Marriage…. Children …. White picket fence was never my priority. Being happy… Healthy….. Hard working and loved and loving was always somethng that I strived for.
I thought everything else would fall into place. So this voice telling me “you will never get married”, “you get no one” “you will never have children.” “Don’t even look at them””You don’t get a job” “die for your ex” “committe suicide”… “Die of child molestation” ..so this is just not making sense to me.
So I’m sitting in my parents house… Jobless (because the spirit made me quit), single (because the spirit pretended to be my ex), friendless (cause I then isolated myself) , exhausted from arguing with this spirit in mind ALL day and I am trying to figure out how to rebuild my life.
My mother for the first time in her life said, “I wish there was a marriage or a baby or something, I’m tired of all these funerals.” Still I never felt pressure to obtain these things. Just to work hard and help out the community… And live simple with some comforts here and there.
Before things got bad. The spirit said “you gave it all up for your ex.”

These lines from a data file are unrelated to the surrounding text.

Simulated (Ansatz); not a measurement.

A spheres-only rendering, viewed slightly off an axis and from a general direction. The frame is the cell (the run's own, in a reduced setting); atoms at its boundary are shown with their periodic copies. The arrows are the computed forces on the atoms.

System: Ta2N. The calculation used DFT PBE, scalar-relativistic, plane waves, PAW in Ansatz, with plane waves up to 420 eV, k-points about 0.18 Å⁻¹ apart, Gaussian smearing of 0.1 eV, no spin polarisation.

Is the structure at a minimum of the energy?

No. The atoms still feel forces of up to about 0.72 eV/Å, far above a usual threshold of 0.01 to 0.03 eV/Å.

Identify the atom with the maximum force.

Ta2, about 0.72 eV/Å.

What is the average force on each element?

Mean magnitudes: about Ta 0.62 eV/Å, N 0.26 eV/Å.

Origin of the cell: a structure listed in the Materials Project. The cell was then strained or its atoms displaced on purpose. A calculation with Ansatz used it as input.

I never thought it would be this bad. And bad is a state of being…. I say “state of being” because I can’t say “state of mind”, because in general I know that I’m still there somewhere… The optimistic person, with dreams and talent and things to share with the world. So I can’t say this is my state of mind however …. This voice … Is my state of being …. altering it … With negativity…. Trying to convince me of soo many lies. So many.
So I was never pressured to marry or have children. So I’m not sure why this is the main topic of this spirit. Or why extremities were taken.
He just said, “extremities were taken because I know how to curse one.”, “How powerful am I?””Go all the way home (kill yourself)””I will curse everyone”
It’s been hard because I have to hear all of this while mourning my grandmother.